The geriatrics have triumphed in Paris. Simone Biles, the greatest of all gymnasts, won gold medals in Paris, the same ones she won at Rio 2016. She is 27 now, elderly amongst gymnasts, and to win medals eight years apart in that sport is stunning.

Novak Djokovic, the greatest tennis player in the history of the men’s game, won gold in Paris, an astonishing 16 years after winning bronze in Beijing. His dominance at age 37 — defeating players 16 years his junior — is unparalleled, and admired by all fair-minded tennis fans. Sadly many fans resent that the Serb is the greatest ever, having been enchanted by the elegant Roger Federer or infatuated by the glamorous Rafael Nadal. Having left both of them behind, Djokovic completed his collection of tennis titles by winning gold for Serbia; the emotion of the moment left the passionate patriot shaking and weeping with emotion.
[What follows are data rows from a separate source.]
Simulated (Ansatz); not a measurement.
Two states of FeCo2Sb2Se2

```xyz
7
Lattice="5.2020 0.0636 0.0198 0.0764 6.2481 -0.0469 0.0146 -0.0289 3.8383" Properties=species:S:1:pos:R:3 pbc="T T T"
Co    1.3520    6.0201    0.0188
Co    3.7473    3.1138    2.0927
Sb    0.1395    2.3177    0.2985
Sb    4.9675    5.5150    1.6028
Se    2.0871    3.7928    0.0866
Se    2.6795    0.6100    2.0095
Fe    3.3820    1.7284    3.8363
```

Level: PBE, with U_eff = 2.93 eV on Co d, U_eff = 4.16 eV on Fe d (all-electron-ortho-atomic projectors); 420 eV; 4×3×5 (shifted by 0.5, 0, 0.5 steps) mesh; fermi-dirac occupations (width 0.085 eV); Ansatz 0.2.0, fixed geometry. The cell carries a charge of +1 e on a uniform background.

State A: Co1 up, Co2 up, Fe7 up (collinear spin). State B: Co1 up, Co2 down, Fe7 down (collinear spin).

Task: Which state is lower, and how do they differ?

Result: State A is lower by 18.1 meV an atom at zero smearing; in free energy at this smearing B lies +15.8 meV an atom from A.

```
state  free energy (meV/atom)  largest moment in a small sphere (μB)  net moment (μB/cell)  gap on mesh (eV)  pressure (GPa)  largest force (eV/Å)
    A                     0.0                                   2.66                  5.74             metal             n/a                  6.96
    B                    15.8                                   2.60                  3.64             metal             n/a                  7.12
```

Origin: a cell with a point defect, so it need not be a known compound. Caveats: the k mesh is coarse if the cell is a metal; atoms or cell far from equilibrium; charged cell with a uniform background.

The longest time between honours may belong to Eric Liddell, who won gold in the men’s 400 metres at the 1924 Olympics, the last time Paris hosted the games. A few weeks ago, to mark the centenary of that win, the University of Edinburgh awarded him a posthumous honorary doctorate. It was accepted by Patricia Liddell Russell, his daughter, who travelled from Ontario for the ceremony. Liddell married a Canadian, and his widow and children have been in Canada since the 1940s.

You know his story — or at least part of it — even if you don’t remember his name. Liddell, along with his fellow British sprinter Harold Abrahams, were the principal figures whose story was told in the 1981 film Chariots of Fire. The greatest Olympic film ever made, it won Best Picture at the Academy Awards.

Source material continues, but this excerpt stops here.